We didn’t pursue the analysts track test to see whether we could build a better model in a conventional tool. The point is really irrelevant. KXEN will build great models given the right data. It will do this faster than a conventional analyst ever could. It can update & redeploy faster, and it can do it over multiple models. Case closed. If you only ever build a couple of models and can spend plenty of time over them, don’t bother with KXEN.
Picking up our car analogy. As one of the supercars of the analytics world of course we want one, despite and because of its occasional quirks. KXEN software is an excellent addition to the customer insight team’s toolbox where it would comfortably sit alongside traditional analytical software to explore features discovered in InfiniteInsight and tools to build and engineer modelling datasets. As an overall component of your CRM architecture, it will increase the speed and efficiency of the Modelling / Analysis team enabling them to quickly understand the feasibility of whether a particular scenario can be modelled.
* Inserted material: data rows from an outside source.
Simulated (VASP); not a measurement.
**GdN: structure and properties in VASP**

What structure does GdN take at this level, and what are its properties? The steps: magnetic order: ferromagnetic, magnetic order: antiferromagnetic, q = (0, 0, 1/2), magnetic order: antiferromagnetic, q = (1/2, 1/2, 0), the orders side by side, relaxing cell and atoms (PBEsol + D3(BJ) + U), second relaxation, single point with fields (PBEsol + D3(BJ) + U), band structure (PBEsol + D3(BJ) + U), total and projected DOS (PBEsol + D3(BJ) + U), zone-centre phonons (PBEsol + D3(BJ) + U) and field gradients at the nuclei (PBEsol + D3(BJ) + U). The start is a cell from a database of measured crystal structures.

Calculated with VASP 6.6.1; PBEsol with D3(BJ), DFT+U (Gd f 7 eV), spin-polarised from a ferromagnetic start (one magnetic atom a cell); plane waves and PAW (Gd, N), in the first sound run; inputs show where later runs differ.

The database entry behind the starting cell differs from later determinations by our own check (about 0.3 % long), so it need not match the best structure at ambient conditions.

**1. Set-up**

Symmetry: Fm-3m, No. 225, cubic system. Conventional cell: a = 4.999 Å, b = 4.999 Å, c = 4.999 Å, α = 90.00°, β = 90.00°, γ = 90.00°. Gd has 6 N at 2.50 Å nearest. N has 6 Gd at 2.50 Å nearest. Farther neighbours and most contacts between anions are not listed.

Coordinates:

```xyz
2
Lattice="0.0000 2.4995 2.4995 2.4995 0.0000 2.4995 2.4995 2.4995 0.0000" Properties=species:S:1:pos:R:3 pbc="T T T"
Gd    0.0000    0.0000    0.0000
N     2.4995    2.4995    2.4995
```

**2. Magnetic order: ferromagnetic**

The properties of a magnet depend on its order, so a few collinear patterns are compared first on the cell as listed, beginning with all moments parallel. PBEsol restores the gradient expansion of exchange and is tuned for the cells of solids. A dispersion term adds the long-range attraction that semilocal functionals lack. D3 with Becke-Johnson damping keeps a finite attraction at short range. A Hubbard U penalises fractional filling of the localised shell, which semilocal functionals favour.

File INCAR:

KXEN commercials place it at the high end of analytical engines, but if you are considering this, a bit like a supercar, price won’t be your only interest. By recognising the commercial benefits of delivering powerful models fast, from speed and reliability of updating, through to ease of deployment, a convincing business case could be constructed that would counter the clearly higher price tag of such a solution. The purchase decision for InfiniteInsight won’t be made on the GUI or its data preparation functionality. What it will be judged on is its ability to build quality models that deliver efficiencies and demonstrable ROI. Modeler delivers this through the algorithms at the heart of the product which have harnessed Structured Risk Minimisation (SRM). With KXEN software installed and operating, the business might find itself in a position to decide whether it wants more productivity from the existing modelling team or achieve the same but with a smaller team. Hopefully for the analysts out there the former!
KXEN’s product positioning, claims that it is aimed at marketers but our experience is that marketers are not the users of such tools. We see this as still very much the domain of the marketing analyst or statistician who will be tasked with the modelling work as marketers do not generally have the data wherewithal or statistical background that is needed to execute the full modelling lifecycle. The software, however good, still requires the modelling scenario to be properly framed, after which an appropriate modelling universe needs to be defined along with the target variable and potential explanatory variables. All these actions require ‘hands-on’ data work to engineer a modelling dataset that is ‘fit for purpose’.
Of course, data is the key ingredient for any modelling work, and the quality of that data is paramount to the success of model, as is the breadth and volume of data available within the organisation in an accessible form. If these criteria are met then KXEN InfiniteInsight will undoubtedly provide the quickest answers and deliver quality models.
Addendum - Structured Risk Minimization
The primary challenge for statisticians has been to build highly accurate models that are also reliable. This is particularly challenging with the advent of Big Data where there are high volumes of potential variables to use. Traditional statistics generally only produce an accurate model with a few variables, so an expert is needed to reduce the number of variables before building a model. The more variables there are, the more difficult it can be to build a reliable model. Only the expertise of the statistician or competent analyst guarantees the reliability of the model.
SRM was a breakthrough in mathematics and statistics made by the Russian mathematicians Vladimir Vapnik and Alexey Chervonenkis, which for the first time makes it possible to automatically build reliable and accurate models. In contrast to traditional statistical models, SRM models become more accurate and are still reliable as the number of variables is increased. Model Accuracy and Reliability are determined by the data, not by the expert. Certainly worth a further read if you are interested in how the engine works.